Published: December 28, 2018

The results of the 2018 ABA Techreport are in, and nothing much has changed. It’s looking like the law biz has reached peak tech adoption.

And it is still way behind every other business sector you could think of—like 2 or 3 times behind.

The most telling stat to emerge from this report IMHO is the percentage of firms which have adopted practice management tools. These numbers have remained steady over the last few years, and they are way short of where they should be.

About a third of solo and under 10 firms have PM software; 62 percent of firms with 11-49 members; and about half of larger firms employ these tools.

One point here is that there is a glaring hole in what this software can provide: there is not one single platform that addresses every single need of a law firm’s practice management. So many firms, I’m guessing, try to cobble together whatever their firms need without going to a major platform because they will need to get add-ons anyway. The first platform that can provide every single practice management need may be the one to take the legal business over the hump.

At the same time that law firms can’t figure out how to manage their own practices, potential clients are getting more and more access to apps that do legal work for them at a fraction of the cost of law firms. While these apps work on the lower end of things (like traffic tickets), it is easy to see them climbing up the legal needs ladder. One factor driving this may be that client interfaces on web pages are intimidating and hard to navigate. Just sayin’.

One area of growth, though, is in apparent response to new privacy statutes like the GDPR, as the acquisition of metadata removal software is gaining in firms.

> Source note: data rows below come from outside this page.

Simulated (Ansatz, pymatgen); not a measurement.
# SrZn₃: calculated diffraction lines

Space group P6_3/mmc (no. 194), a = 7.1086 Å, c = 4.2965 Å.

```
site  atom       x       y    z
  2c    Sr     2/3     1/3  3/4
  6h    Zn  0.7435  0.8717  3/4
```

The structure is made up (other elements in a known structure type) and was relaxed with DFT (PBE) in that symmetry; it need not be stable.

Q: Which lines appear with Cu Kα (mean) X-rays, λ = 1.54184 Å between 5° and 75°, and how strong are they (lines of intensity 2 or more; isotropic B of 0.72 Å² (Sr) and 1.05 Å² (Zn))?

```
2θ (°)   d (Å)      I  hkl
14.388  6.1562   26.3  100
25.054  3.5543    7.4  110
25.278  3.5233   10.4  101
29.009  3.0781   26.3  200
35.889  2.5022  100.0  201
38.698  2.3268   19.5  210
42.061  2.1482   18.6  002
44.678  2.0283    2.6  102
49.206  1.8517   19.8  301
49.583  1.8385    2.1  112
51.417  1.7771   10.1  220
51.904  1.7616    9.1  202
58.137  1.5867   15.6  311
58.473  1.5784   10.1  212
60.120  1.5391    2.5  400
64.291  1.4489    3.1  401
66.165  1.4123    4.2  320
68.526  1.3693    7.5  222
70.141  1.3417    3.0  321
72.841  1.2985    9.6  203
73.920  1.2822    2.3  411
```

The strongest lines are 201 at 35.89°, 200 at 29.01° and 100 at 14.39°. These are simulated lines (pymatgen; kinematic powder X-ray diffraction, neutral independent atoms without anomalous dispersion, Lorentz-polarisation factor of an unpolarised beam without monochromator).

While in-house software is not growing, off-line usage certainly is, at least in small firms. Nearly 70 percent of attorneys affiliated with small firms now can work remotely, almost twice as many as three years ago. Large firms, however, are seeing a decline of this capability.

So it looks to some of us as if a couple of things need to happen to get out of the rut: more user-friendly client interfaces on the one hand, and better-developed an utilitarian practice management software platforms on the other.

So I’m sure this will all be cleared up by next year.